Metadata-Version: 2.4
Name: barecat
Version: 0.2.5
Summary: Scalable archive format for storing millions of small files with random access and SQLite indexing.
Author-email: István Sárándi <istvan.sarandi@gmail.com>
License: MIT License
        
        Copyright (c) 2023 István Sárándi
        
        Permission is hereby granted, free of charge, to any person obtaining a copy
        of this software and associated documentation files (the "Software"), to deal
        in the Software without restriction, including without limitation the rights
        to use, copy, modify, merge, publish, distribute, sublicense, and/or sell
        copies of the Software, and to permit persons to whom the Software is
        furnished to do so, subject to the following conditions:
        
        The above copyright notice and this permission notice shall be included in all
        copies or substantial portions of the Software.
        
        THE SOFTWARE IS PROVIDED "AS IS", WITHOUT WARRANTY OF ANY KIND, EXPRESS OR
        IMPLIED, INCLUDING BUT NOT LIMITED TO THE WARRANTIES OF MERCHANTABILITY,
        FITNESS FOR A PARTICULAR PURPOSE AND NONINFRINGEMENT. IN NO EVENT SHALL THE
        AUTHORS OR COPYRIGHT HOLDERS BE LIABLE FOR ANY CLAIM, DAMAGES OR OTHER
        LIABILITY, WHETHER IN AN ACTION OF CONTRACT, TORT OR OTHERWISE, ARISING FROM,
        OUT OF OR IN CONNECTION WITH THE SOFTWARE OR THE USE OR OTHER DEALINGS IN THE
        SOFTWARE.
        
Project-URL: Homepage, https://github.com/isarandi/barecat
Project-URL: Documentation, https://istvansarandi.com/docs/barecat/api/barecat/Barecat.html
Project-URL: Repository, https://github.com/isarandi/barecat
Project-URL: Issues, https://github.com/isarandi/barecat/issues
Project-URL: Author, https://istvansarandi.com
Keywords: sqlite,dataset,storage,archive,random-access,image-dataset,filesystem,key-value-store,deep-learning,data-loader,file-indexing
Classifier: Development Status :: 4 - Beta
Classifier: Intended Audience :: Developers
Classifier: Intended Audience :: Science/Research
Classifier: Topic :: Scientific/Engineering :: Information Analysis
Classifier: Topic :: Software Development :: Libraries
Classifier: Topic :: System :: Archiving
Classifier: Topic :: System :: Filesystems
Classifier: License :: OSI Approved :: MIT License
Classifier: Programming Language :: Python
Classifier: Programming Language :: Python :: 3
Classifier: Programming Language :: Cython
Classifier: Operating System :: POSIX :: Linux
Requires-Python: >=3.9
Description-Content-Type: text/markdown
License-File: LICENSE
Requires-Dist: multiprocessing-utils
Requires-Dist: tqdm
Requires-Dist: crc32c
Dynamic: license-file

# Barecat

**[Full API Reference Docs](https://istvansarandi.com/docs/barecat/api/barecat/Barecat.html)**

Barecat (**bare** con**cat**enation) is a highly scalable, simple aggregate storage format for
storing many (tens of millions and more) small files, with focus on fast random access and 
minimal overhead.

Barecat can be thought of as a simple filesystem, or as something akin to an indexed tarball, or a
key-value store. Indeed, it can be [mounted via FUSE](https://github.com/isarandi/barecat-mount), converted to a tarball, or used like a dictionary
within Python.

Barecat associates strings (file paths) with binary data (file contents). It's like a dictionary,
but it has some special handling for '/' characters in the keys, supporting a filesystem-like
experience (`listdir`, `walk`, `glob`, etc).

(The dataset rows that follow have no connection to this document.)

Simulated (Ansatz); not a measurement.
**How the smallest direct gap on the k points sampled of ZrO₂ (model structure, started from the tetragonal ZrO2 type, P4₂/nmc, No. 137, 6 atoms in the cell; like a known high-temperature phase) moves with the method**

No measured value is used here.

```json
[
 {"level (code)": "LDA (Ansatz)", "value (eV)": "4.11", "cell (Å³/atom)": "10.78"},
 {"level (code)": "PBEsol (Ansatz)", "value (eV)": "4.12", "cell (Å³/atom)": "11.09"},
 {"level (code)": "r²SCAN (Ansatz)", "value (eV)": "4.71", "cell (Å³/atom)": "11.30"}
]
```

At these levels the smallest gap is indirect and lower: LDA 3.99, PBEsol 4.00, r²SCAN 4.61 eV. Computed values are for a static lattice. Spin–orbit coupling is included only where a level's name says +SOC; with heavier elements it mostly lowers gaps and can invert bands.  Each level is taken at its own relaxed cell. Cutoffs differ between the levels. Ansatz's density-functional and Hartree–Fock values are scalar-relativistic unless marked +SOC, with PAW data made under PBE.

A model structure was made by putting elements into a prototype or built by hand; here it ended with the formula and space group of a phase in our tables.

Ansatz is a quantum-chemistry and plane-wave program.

Internally, all the data is simply concatenated one after another into one or more data shard files.
Additionally, an index is maintained in an SQLite database, which stores the shard number, the offset
and the size of each inner file (as well as a checksum, and further filesystem-like metadata 
like modification time). Barecat also maintains aggregate statistics for each directory, such as the
total number of files and total file size.


![Architecture](./figure.png)

As you can see, the Barecat format is very simple. Readers/writers are easy to write in any language, since
SQLite is a widely-supported format.


## Background

A typical use case for Barecat is storing image files for training deep learning models, where the
files are accessed randomly during training. The files are typically stored on a network file
system, where accessing many small files can be slow, and clusters often put a limit on the number
of files of a user. So it is necessary to somehow merge the small files into big ones.
However, typical archive formats such as tar are not suitable, since they don't allow fast random
lookups. In tar, one has to scan the entire archive as there is no central directory.
Zip is better, but still requires scanning the central directory, which can be slow for very large
archives with millions or tens of millions of files.

We need an index into the archive, and the index itself cannot be required to be loaded
into memory, to support very large datasets.

Therefore, in this format the metadata is indexed separately in an SQLite database for fast lookup
based on paths. The index also allows fast listing of directory contents and contains aggregate
statistics (total file size, number of files) for each directory.

## Features

- **Fast random access**: The archive can be accessed randomly, addressed by filepath,
  without having to scan the entire archive or all the metadata.
  The index is stored in a separate SQLite database file, which itself does not need to be loaded
  entirely into memory. Ideal for storing training image data for deep learning jobs.
- **Sharding**: To make it easier to move the data around or to distribute it across multiple
  storage devices, the archive can be split into multiple files of equal size (shards, or volumes). 
  The shards do not have to be concatenated to be used, the library will keep all shard files open
  and load data from the appropriate one during normal operations.
- **Fast browsing**: The SQLite database contains an index for the parent directories, allowing
  fast listing of directory contents and aggregate statistics (total file size, number of files).
- **Intuitive API**: Familiar filesystem-like API, as well as a dictionary-like one.
- **Mountable**: The archive can be efficiently mounted in readonly or read-write mode.
- **Simple storage format**: The files are simply concatenated after each other and the index contains
  the offsets and sizes of each file. There is no header format to understand. The index can be
  dumped into any format with simple SQL queries.

## Command line interface

To create a Barecat archive, use the `barecat-create` or `barecat-create-recursive` commands, which 
are automatically installed executables with the pip package.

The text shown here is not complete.